Ok so January is OVER. Woohoo. This means I have a full month where my solar farm was actually operating at full capacity (well not quite…we have not replaced the missing 10 panels from the storm damage, and I suspect some strings may be turned off as a result, but its fairly minimal). Because we had our farm switched on in the middle of a month, and then had the storm damage, and also had some brief downtime for meter related stuff, there have not been long periods of uninterrupted operation so that I can analyze the data. Hopefully this is almost over and we can get to the point where the generation is steady and predictable… Anyway for those new to this blog, this is a 1.23kwp solar farm, kind of near the midlands UK. Commissioned in October 2024. here are the details: (first the Solis inverter combined data)

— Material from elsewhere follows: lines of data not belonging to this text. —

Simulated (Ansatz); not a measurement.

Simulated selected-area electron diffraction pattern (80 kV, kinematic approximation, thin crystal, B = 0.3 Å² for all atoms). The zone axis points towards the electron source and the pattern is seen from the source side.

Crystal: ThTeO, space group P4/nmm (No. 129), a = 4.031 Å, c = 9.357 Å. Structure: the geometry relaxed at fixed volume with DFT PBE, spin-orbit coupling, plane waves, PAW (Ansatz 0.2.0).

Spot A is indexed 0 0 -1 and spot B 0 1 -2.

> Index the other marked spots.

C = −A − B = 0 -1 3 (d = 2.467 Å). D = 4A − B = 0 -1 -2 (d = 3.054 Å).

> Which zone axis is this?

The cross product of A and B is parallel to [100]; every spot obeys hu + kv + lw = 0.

You can see just how variable the generation is. There have been some really wet days and plenty of cloudy ones. It is January after all, so this is to be expected. Ignore the GBP scale, its not accurate, but the kwh is. I have no idea why they bother showing it as ‘full load hours’. Who cares? Its a crazy metric. We know the theoretical full load, but how does that help us. You can’t even remove the line! Anyway, the real figure that matters is 38,216kwh. In the same period the solar in my garden generated 41kkwh. This is disproportionately low. Thats 10kwh per kwp for my home solar. The farm is 30.7kwh per kwp, so 10x the output, despite being the EXACT same panels. Why? Because we have really bad winter-shading on our home panels and the farm has zero shading by design. Shading is everything!
Now time for the meter-level (Orsis) data:
You will notice the monthly data is lower, a difference of 743kwh or 1.9% of generated output. Why? Line losses basically. We generate more power at the inverter level but by the time it goes from DC to AC and then through the ten cables to the switchgear box and gets read by the meter, we have lost 1.9%. This is higher than I would like, and I do find myself wondering how its possible to lose 743kwh just by heat. Thats running an electric heater on full blast for 10 days over the course of a month. The trouble is when you translate in your head from domestic level numbers to grid scale it all starts to seem ludicrous :D.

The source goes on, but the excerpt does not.